NittanyNation takes a look at some of the excerpts that stand out in the 43-page lawsuit that Pennsylvania Gov. Tom Corbett filed against the NCAA on Wednesday, in hopes to get Penn State's sanctions overturned:
Page 4 -- The NCAA took the public position that its unique and unprecedented actions were necessary to correct a "culture" at Penn State that improperly exalted the football program to a position of "deference" and "reverence" within the university. While the role of football and other high-profile sports on college campuses is certainly a legitimate subject for debate, the notion that this phenomenon is in any way unique to Penn State defies credulity.
Page 25 -- Division I college football is a huge generator of revenue for participating institutions, and virtually all "football schools" treat their football coaches and programs with "deference" and "reverence." The NCAA, of course, contributes directly to this "culture" by permitting and condoning lucrative television and apparel contracts for its major conferences and institutions, outsourcing its postseason to for-profit entities such as bowl games and the Bowl Championship Series, and allowing the contests between its most skilled "student-athletes" to become national prime time entertainment on a weekly basis.
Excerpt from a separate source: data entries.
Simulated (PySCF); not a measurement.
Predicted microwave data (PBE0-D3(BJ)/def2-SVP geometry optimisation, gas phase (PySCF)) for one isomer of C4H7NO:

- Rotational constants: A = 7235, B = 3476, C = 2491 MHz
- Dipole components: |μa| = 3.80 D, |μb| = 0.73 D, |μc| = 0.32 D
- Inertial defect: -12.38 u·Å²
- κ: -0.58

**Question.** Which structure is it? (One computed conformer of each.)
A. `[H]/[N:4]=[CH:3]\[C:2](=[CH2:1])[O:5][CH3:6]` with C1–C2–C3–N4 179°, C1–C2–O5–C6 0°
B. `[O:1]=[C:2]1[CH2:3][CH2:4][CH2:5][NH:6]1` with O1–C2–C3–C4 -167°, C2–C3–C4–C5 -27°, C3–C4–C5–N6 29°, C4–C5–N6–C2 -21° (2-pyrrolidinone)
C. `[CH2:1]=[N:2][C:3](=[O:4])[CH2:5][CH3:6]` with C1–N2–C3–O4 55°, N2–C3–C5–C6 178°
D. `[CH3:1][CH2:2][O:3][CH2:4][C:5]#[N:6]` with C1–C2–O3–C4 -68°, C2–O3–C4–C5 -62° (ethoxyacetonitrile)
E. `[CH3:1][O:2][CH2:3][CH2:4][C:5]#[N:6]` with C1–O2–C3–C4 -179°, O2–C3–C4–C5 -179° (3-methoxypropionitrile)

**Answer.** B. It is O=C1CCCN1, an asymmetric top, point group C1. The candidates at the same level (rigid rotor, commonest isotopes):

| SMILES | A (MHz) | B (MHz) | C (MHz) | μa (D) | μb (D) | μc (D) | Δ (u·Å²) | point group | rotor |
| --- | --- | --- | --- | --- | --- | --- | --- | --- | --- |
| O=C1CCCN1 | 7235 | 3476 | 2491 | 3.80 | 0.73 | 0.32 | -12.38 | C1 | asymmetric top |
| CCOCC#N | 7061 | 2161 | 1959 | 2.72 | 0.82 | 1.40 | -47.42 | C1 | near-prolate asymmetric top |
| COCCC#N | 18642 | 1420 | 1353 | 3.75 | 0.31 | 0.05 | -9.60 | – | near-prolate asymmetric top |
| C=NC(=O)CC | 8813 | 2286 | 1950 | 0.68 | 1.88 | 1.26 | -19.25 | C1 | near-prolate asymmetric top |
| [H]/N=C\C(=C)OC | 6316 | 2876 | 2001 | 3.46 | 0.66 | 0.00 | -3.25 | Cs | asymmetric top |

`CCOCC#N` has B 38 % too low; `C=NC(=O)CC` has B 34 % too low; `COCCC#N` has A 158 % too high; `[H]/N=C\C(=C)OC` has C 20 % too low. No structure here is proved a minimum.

Page 38 -- The role that a championship-caliber football program can play in the health of a university has been articulated by Dr. Emmert himself, who, as chancellor of Louisiana State University in 1999, defended the hiring of big-name football coach at a seven-figure salary by saying, "Simply put, success in LSU football is essential for the success of Louisiana State University."
Page 29 -- [A]t least ten Penn State football players transferred from Penn State, taking advantage of the NCAA's sanction that allowed them to play immediately for competing schools. At least five football recruits severed their commitments to Penn State. Like children looting a newly broken pinata, competing colleges and universities promptly snapped up the newly available football players, strengthening their own football programs at the expense of the one the NCAA had conspired to decimate.
Pages 19-20 -- On November 17, 2011, Dr. Emmert issued a letter to Penn State President Rodney Eirckson demanding Penn State's production of information related to the grand jury indictment. After issuing the letter, Dr. Emmert posted it on the NCAA's website, itself a departure from the NCAA's long-standing tradition of not publicizing its commencement of investigations against its member institutions: This disciplinary action would be different, and Dr. Emmert wanted everyone to know it.
Page 15 -- The fact that the alleged actions of those involved in the tragic events at Penn State were criminal, and that no violations of NCAA rules had been identified, would not dissuade Dr. Emmert from seizing upon the international publicity that the Penn State matter had instantly attracted to make a show of unprecedented and aggressive discipline -- discipline that he, with the input of a handful of university presidents and chancellors, would determine and impose. Once and for all, the NCAA would shed the reputation of being soft on discipline, even if doing so meant ignoring the existing NCAA rules and processes that its member institutions justifiably expected and to which they were entitled.